Lazy and eager API design

This is a somewhat general API interface design question and I am still wondering about the idiomatic “Julian” way of formulating it, so I thought I would ask here.

Suppose I have a vocabulary of verbs f, g, h, which operate on some objects. These operations can either be lazy or eager (think eg Base.filter vs Iterators.filter). Both the lazy and the eager versions can be advantageous, and the user should feel free to decide when to actually instantiate intermediate objects (eg after benchmarking/profiling, suppose there is no good general answer because it depends on dimensions etc).

I can imagine various approaches:

  1. using a wrapper type for the lazy version, use the capitalized type name for that, and the small letter version for the eager one. Eg F vs f. This can be neat, but exposes the implementation (perhaps the user should not care about the wrapper type).

  2. put the lazy and eager versions in submodules, eg ThatModule.f and ThatModule.Lazy.f. This can be cumbersome and confusing, and precludes having both in the same namespace.

  3. govern lazyness with a keyword, eg f(x; lazy = true). This is not type stable (unless we rely on constant propagation).

What would you recommend?

1 Like

how about making f(x) lazy by default and add a run(f(x)) for the eager one? (eagerness is explicit) It is a bit similar to the mutating functions approach that calls the mutating one on a internally copy of the input. I consider lazy the more ‘generic’ case as it has state.

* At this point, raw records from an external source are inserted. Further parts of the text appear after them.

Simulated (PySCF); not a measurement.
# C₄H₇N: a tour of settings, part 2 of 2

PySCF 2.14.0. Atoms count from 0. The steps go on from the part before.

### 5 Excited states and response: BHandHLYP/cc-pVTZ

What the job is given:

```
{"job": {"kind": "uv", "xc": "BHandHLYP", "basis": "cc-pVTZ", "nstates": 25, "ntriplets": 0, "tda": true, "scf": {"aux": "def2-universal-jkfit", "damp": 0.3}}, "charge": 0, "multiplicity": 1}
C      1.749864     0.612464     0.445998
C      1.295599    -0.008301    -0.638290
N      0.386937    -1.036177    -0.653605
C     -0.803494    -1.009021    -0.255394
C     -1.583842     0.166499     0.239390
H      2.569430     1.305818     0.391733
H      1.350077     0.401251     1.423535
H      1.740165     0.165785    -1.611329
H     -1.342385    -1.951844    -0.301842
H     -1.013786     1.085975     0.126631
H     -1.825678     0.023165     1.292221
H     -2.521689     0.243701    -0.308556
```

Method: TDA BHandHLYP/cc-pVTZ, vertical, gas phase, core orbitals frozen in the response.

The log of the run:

I like 3. as well; for the lazy/eager dispatch you could create methods with different number of arguments or dispatch on some singleton…

Lazy-as-default seems sane to me – if the user wants the eager computation then they can wrap the lazy function call in Base.collect or YourModule.materialize or something similar.

1 Like

This is probably somewhere that could use some coordination across packages. In IndexedTables all operations are eager by default but lazy version are often also possible, just not exposed to the user and I’m curious what’d be a nice API. Lazy by default here would be very breaking unfortunately, even though it feels like the cleanest design (with some collect or copy to materialize it).

1 Like

Many interfaces in Julia (incl Base, the standard libraries, and various packages) offer both lazy and eager versions (in some cases a package complementing an existing API).

I agree that coordinating some general syntax for this would be nice, so the solution would ideally be one which is free from type piracy (so keywords are out).

I am somewhat reluctant to take a general stand on whether being eager or lazy should be the default, as I think it depends on the problem. An ideal API would just have both.

1 Like

LazyArrays.jl now has Applied much like Broadcasted to represent generic call trees. There is a PR (or rather my suggestion) for creating non-materialized Broadcasted and Applied object with a macro @~. You can get a lazy object from, e.g., @~ f(g(h.(x) .+ y), z).

I think it would be nice to have a common syntax like @~ macro and common representation like Applied for lazy API. You can then specialize materialize for Applied{<:ApplyStyle, typeof(YOUR_FUNCTION)} to evaluate the call tree. It may be nice to also have something equivalent to Broadcast.instantiate to turn Applied{<:ApplyStyle, typeof(YOUR_FUNCTION)} to the public lazy API of your package.

2 Likes

Are there relevant iterators that cannot be lazy by design?

Either way, why didn’t we go for a lazy by default pattern to get people used to collecting/materializing? That way all functions that iterators in some kind, would only materialize where expected.
Maybe even make iterators that can be lazy - if such exists - hiding the full result. And specializing collect for them to instantly return the full result.